Wwhether this means to be funny or not, I think you should know that some women who stumble on it do not like to be labeled as sorostitutes or sweet ass by a 40 year old pervert.
Richard: "I have two responses. (1) I'm a 35 year old pervert, thank you very much. And (2)this is a satirical blog that can't be easily 'stumbled on' through search engines and which is intended for friends who understand that its 'voice' is largely a manufactured persona."
Chip: You seem to have scorned the wrong sorostitute this time, my friend.
The comment led us to wonder, however, if we haven't gone too far in offending some of the various "types" around town, from hipsters to artists to kickballers to local fashion bloggers. Checking back through some of our previous talkbacks, we discovered these posts:
Zaguar, local artist: "I spent an entire afternoon with magazines cutting and pasting the heads of Reagans on the bodies of Mike Tysons for my recent collage show and then Chip comes along and calls it 'not art.' Of course it hurts!"
Local kickball star: "Richard often suggests that kickball is not a real sport. Well, toss me another sixer of PBR to the pitcher's mound and let me don my Pooh suit and I'll show him what's what!"

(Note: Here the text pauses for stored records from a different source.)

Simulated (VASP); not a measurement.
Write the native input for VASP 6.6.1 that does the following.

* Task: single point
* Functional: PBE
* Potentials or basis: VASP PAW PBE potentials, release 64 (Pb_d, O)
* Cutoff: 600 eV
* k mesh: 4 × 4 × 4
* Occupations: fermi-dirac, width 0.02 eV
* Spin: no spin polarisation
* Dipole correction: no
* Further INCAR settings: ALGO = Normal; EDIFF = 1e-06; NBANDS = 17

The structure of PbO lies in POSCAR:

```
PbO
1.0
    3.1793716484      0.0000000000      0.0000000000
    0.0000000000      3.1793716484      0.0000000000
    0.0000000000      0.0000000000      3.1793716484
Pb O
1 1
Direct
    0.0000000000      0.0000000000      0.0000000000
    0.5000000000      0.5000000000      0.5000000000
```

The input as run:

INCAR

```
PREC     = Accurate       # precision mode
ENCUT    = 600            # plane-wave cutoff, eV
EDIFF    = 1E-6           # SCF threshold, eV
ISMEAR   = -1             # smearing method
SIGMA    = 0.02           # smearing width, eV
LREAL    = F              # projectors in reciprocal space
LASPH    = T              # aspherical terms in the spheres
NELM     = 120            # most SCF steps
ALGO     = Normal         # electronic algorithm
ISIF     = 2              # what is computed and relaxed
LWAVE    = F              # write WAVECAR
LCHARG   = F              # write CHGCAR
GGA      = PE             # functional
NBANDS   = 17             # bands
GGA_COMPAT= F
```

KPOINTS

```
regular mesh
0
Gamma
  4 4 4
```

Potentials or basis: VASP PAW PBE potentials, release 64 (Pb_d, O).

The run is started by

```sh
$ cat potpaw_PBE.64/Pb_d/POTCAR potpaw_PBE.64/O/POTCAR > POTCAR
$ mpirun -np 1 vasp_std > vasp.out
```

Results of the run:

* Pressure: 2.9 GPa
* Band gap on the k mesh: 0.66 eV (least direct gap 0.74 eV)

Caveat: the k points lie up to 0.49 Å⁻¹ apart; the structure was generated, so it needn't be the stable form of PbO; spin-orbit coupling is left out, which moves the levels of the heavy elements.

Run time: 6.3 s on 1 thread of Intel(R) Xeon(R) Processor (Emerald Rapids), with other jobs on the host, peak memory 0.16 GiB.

Replay hipster: "Anybody who's spent as much time here as Richard and still has the nerve to critique hipster culture is much more of a hypocrite than a hipster. I mean, for the love of Hamm's, he knows the name of the bartenders!"
Katy Seib.l, fashionista: "Just because I post cute pictures of myself on a public blog and analyze how cute I look does NOT give the boys a right to go around saying that I'm pretty. Now check out this 'delightfully feminine, totally retro and office-appropriate' look.
Loyal LC reader King Tosser will offer a reading from his book Rebels Wit Attitude: Subversive Rock Humorists this evening at the Raven and the boys plan to be there to Chronicle the event (and get sloshed on free wine). Congrats to the Tosser!
Richard: "Yes, congratulations, although I'm more than a little pissed that the guy still hasn't scored his friend a book contract to transform this controversial blog into a bestseller."